As the Braves enter their second week of games, I feel that it is worth adding a dash of perspective to the doom-and-gloom that has been hovering over these parts lately. Let's think back to a year ago. After 2 weeks of the 2009 season, do you remember which teams were in playoff position? I bet you don't. Here are the 9 teams who would have made the playoffs (or been tied for a spot) after Week 2 of 2009:
- NL East: Marlins
- NL Central: Cubs
- NL West: Dodgers
- NL Wild Card: Padres
- AL East: Blue Jays
- AL West: Mariners
- AL Central and AL Wild Card: 3-way tie between White Sox, Royals, and Tigers
That's right. Only 1 of the 8 eventual playoff teams (the Dodgers) was in playoff position after 2 weeks. You could literally do a better job by picking teams at random. Only 2 other 2009 playoff teams (the Cardinals and Yankees) were even above .500 at that point. The Red Sox and Twins were 6-6. The Phillies were 5-6. The Rockies were 4-7. The Angels were 4-8.
This may seem obvious, but it really isn't when your team is playing poorly: a bad two-week stretch is not a death sentence, even (especially) if it occurs at the beginning of the season. Likewise, getting off to a hot start is no guarantee of future success. Just ask the 2009 Blue Jays or Padres.
Lots of fun charts and graphs after the jump...
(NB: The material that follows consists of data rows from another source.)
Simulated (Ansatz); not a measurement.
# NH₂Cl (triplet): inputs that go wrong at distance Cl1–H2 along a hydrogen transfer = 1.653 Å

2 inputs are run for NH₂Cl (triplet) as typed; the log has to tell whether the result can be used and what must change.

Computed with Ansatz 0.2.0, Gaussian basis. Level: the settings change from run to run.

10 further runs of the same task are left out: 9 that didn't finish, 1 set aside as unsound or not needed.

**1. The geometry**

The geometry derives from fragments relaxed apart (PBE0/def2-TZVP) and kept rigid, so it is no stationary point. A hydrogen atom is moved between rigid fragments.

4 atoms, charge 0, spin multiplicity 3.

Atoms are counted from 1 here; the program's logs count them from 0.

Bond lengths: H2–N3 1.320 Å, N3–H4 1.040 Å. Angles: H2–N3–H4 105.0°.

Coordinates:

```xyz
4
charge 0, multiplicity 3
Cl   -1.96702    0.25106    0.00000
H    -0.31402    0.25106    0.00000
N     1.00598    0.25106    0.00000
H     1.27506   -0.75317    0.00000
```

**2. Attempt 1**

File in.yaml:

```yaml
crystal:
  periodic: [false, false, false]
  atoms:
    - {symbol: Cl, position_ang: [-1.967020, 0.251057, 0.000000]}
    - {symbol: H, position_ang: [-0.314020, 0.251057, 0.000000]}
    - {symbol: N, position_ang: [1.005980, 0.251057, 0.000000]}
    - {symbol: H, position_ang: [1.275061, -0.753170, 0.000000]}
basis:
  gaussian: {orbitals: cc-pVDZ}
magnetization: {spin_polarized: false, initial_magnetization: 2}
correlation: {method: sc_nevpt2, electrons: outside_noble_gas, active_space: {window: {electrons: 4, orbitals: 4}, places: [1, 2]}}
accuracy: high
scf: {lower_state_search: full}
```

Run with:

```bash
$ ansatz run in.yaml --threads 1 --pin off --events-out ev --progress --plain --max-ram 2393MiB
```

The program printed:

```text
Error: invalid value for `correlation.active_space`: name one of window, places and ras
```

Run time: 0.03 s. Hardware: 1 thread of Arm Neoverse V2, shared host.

To see just how big of a difference there was between a team's performance in the first 2 weeks and its performance over the whole year, I plotted each team's Week 2 winning percentage versus its final winning percentage. In the graph below, the further a team is above the black line, the more it overachieved in the first 2 weeks. Likewise, the further below the black line, the more it underachieved.
As you can see, there is a huge amount of variation. Six of the 8 playoff teams underperformed their eventual records in the first 2 weeks. In addition, all 9 of the teams that were in playoff position after Week 2 played worse the rest of the year, in many cases much worse. And it's not just a case of regression to the mean, either--of the 12 teams that were over .500 after Week 2, 5 finished under .500. Similarly, of the of the 12 teams that were under .500 after 2 weeks, 6 finished above .500.
Another way of looking at this issue is to consider the difference between a team's final winning percentage and the winning percentage it had after Week 2. Here is a graph of the differences for the 2009 NL. Positive numbers means the team played better after Week 2, and negative numbers mean the team played worse after Week 2. (Click on the image to enlarge it if you need to.)
Here is the same graph for the 2009 AL:
What these graphs should tell you is that a team's record in the first 2 weeks is usually not indicative of its final record. Seven teams experienced a winning percentage swing of .200 or more, which is a huge amount--a 32-game difference over a full season. Eighteen teams experienced a swing of .100 or more points. In fact, the average difference (positive or negative) was .136 points, or about a 22-game difference over a full season. For you statistics nerds out there, the standard deviation was 0.161.
At this point, if you haven't already closed your browser or started listening to Joe Morgan's Greatest Hits, you may be wondering if the 2009 season was just a fluke. Well, it was pretty fluky, but it was far from a complete fluke. I looked at data from the last 3 seasons (2007-2009) to try to get a more complete picture. First, I looked at how the 24 teams that made the playoffs in those years were doing after Week 2:
Over 40% of eventual playoff teams were under .500 after 2 weeks. I wonder how agonized their fanbases were?Only 29% of playoff teams were in playoff position after Week 2, and that's counting teams that were tied for a spot. These percentages are almost exactly the same as the overall averages. That means that eventual playoff teams were doing no better than average after 2 weeks.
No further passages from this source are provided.